Barry Weiss, carichature

Barry Weiss is a visionary animation and entertainment executive with an $8.6 Billion track record.  He has worked on some of the most profitable and award winning projects of the last fifteen years.  As an animation executive, producer, and collaborator with Sony and Turner, he is recognized as a creative and business leader in the evolution of the animation business and art form.

At Sony, Barry was instrumental in the successful creation of the animated characters for the Stuart Little and Spiderman franchises, as well characters for over 35 feature films including Harry Potter and the Sorcerer’s Stone, Superman Returns and Academy Award nominee Surf’s Up. Barry is credited on 58 feature films and shorts, which garnered two Academy Award’s and eight additional Oscar nominations. 

Barry is a member of the Academy of Motion Picture Arts and Sciences, Short Subject and Feature Animation branch Executive Committee.  He is a charter member of the Academy’s Science and Technology Council and serves as Chairman of the Public Programs and Educational Sub-Committee.  In that role he has been responsible for leading the Council’s public discussion of current and emerging trends in technology in the overall motion picture industry.

Most recently Barry was the Senior Vice President of Animation Production and Artist Development for Sony Pictures Imageworks.  During his 14 year tenure at the studio, Barry planned, created and managed a collaborative creative team that produced the animation and created characters for projects, ranging in creative scope from “Open Season” to “I Am Legend”, which drove $150 million in annual revenue.
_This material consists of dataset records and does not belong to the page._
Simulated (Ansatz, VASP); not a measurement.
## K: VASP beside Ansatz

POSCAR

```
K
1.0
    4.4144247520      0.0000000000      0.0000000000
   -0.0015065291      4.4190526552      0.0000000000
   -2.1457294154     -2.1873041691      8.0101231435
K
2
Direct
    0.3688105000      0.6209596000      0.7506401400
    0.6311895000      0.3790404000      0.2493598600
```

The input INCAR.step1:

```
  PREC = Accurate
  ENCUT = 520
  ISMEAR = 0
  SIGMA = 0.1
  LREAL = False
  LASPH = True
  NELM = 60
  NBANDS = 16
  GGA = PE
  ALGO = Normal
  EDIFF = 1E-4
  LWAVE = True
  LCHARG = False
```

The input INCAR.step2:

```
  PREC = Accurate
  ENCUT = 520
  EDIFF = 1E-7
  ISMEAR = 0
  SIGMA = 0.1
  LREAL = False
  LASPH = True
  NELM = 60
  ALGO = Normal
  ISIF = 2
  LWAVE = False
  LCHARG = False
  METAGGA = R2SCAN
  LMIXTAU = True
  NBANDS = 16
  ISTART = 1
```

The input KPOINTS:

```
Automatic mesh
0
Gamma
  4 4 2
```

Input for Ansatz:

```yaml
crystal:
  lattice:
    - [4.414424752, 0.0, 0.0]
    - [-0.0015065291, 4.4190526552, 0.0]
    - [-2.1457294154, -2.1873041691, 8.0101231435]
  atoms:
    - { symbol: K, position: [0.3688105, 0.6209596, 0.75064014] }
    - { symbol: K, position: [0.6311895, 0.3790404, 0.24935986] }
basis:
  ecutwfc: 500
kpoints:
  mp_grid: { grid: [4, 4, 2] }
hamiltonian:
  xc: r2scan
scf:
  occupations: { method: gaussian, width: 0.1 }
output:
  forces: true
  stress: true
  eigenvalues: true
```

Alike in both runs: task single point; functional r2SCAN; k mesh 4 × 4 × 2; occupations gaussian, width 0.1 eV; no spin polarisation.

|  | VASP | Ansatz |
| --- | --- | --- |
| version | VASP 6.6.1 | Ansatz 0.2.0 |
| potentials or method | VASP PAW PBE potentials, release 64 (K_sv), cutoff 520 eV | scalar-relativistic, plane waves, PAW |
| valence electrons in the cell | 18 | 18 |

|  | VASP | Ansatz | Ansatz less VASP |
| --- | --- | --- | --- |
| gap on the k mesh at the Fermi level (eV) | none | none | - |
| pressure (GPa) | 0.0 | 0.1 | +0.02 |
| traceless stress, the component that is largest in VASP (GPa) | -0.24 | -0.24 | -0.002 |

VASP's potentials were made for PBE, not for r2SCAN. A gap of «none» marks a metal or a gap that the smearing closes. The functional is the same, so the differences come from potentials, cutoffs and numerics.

Barry’s animation career began at Hanna-Barbera and Turner Feature Animation, where he was the principal studio executive and producer, who designed, built and supervised the production infrastructure for the studio's feature film division.  The studio produced the Annie Award winning feature Film "Cats Don't Dance", which Barry co-produced.  He is considered an exceptional budget and resource manager with skills in production and studio management, corporate strategic planning, financial management and operational implementation and talent development.  Barry has lectured all over the world on the subject of animation and technological change.  He has been a keynote speaker at many industry events and major universities.

He received his master's degree in film from the University of Southern California and his undergraduate degree in television and film from Northwestern University.

At the age of twenty two, while still an undergraduate, Barry was the recipient of a Chicago Area Emmy Award for children's programming, as producer of "The Magic Door" for CBS. Barry began his Hollywood career as a Tour Guide at Universal Studio’s Hollywood. He still has fond memories of his daily encounters with mechanical sharks and flash floods.